In the early 1970’s, Dr. Janet Malley had just graduated from Boston University with a degree in government, and her first job was brewing coffee. Malley remembers her boss demanding that she make coffee daily after his morning tennis match. “He wanted his coffee when he came to the office, and I wasn’t particularly interested in making it,” says Malley. She continues, “I didn’t mind coming to work when I was supposed to and doing my job, but I didn’t consider coffee making part of it.”
Historically, career opportunities available to women have been limited, and directed to certain fields, Malley says. Thinking back on her first job, Malley commented, “ I think that the type of job I could get out of college was secretarial says a lot about what kinds of opportunities were open to me.” While none of her male colleges who graduated from college became secretaries, Malley held various secretarial positions after undergrad. “It wasn’t that they were more qualified or smarter. It was harder for me to break through and to do the kinds of things I wanted to do,” says Malley.

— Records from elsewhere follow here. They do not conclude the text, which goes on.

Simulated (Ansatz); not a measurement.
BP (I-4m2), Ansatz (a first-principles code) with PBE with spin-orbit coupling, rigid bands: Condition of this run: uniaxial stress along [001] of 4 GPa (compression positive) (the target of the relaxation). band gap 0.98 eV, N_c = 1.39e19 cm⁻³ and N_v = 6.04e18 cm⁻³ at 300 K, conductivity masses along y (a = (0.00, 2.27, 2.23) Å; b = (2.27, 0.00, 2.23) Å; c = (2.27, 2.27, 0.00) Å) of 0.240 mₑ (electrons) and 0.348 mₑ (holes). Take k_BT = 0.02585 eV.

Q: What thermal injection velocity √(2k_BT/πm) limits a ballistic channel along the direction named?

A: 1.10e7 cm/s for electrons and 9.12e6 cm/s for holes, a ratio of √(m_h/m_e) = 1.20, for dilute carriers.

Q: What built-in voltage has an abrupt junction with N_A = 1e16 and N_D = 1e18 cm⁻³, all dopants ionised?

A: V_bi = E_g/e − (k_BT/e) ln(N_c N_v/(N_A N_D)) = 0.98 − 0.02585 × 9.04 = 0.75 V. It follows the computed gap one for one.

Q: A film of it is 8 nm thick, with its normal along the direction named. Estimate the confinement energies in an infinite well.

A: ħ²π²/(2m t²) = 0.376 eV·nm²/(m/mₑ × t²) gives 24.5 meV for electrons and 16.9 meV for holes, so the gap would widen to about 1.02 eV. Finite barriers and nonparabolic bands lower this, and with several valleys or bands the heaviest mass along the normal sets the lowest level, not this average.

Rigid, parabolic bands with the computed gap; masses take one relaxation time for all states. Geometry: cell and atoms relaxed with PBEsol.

Malley, 63, Ann Arbor, eventually did break through and is currently the Director of Research and Evaluation of the ADVANCE program at the University of Michigan. The ADVANCE program aims at improving the working climate for women and minority groups in fields where underrepresentation of these groups is evident. With the initial focus on providing more opportunities for women, Malley and another colleague wrote the grant for the ADVANCE program. What began as a five-year grant from the National Science Foundation (NSF) in 2002, developed into a permanent program at the University of Michigan due to its success. For the past twelve years, Malley says she focused her efforts on discovering and trying to resolve the factors that are inhibiting women from professionally flourishing.
Growing up on the outskirts of Boston, neither psychology nor research attracted her attention. Yet, spurred by her fascination of statistical analysis she discovered while holding an administration position at the Radcliff College data depository, Malley returned to Boston University to obtain her Ph.D. in psychology. Malley admits that her personal experiences and beliefs motivate her research, which focuses on women’s lives and the factors prohibiting women from succeeding. “I am a feminist,” Malley says, “I looked at the world that way, and I didn’t like that I saw there were discrepancies. There were opportunities that my male counterparts had access to that I did not.”
Every job she has held after receiving her Ph.D. placed Malley in a position to help eliminate those discrepancies. She returned to the Radcliff College Data depository with her Ph.D. to aid researchers collecting data on women’s lives. From there she accepted the position of Associate Director at the Institute of Research on Women and Gender, where she wrote the grant for the ADVANCE program with the other director. As the Director of Research and Evaluation at the ADVANCE program, her interest in women’s lives has not altered, but has become more specific in terms of the underrepresentation of women in certain work fields.
“Rate of participation of women in the sciences has been fairly flat for a long time,” says Malley, “All people are a resource, and we are not taking advantage of that resource.” With over thirty years of research experience behind her, Malley and her research team are dedicated to continuing to identify factors prohibiting women. Despite slow progress, new data is continually collected and analyzed. “This doesn’t happen over night. It requires a sustained effort,” says Malley. Malley determination extends to all aspects of her research, even her research team. Sara Bliss, a member of Malley’s research team says, “She always challenges us to try to new things.”
As a mother, an avid knitter, a retired secretary, and a researcher, Malley’s goal is to see an appropriate representation of women in science fields. Though her hobbies of gardening and cooking are typically stereotyped as womanly activities, her goal is not have certain occupations be associated with gender. “You don’t want to have a department of all white men. That is not what this country looks like, “ says Malley, “departments should reflect what the population looks like, and that benefits everyone.”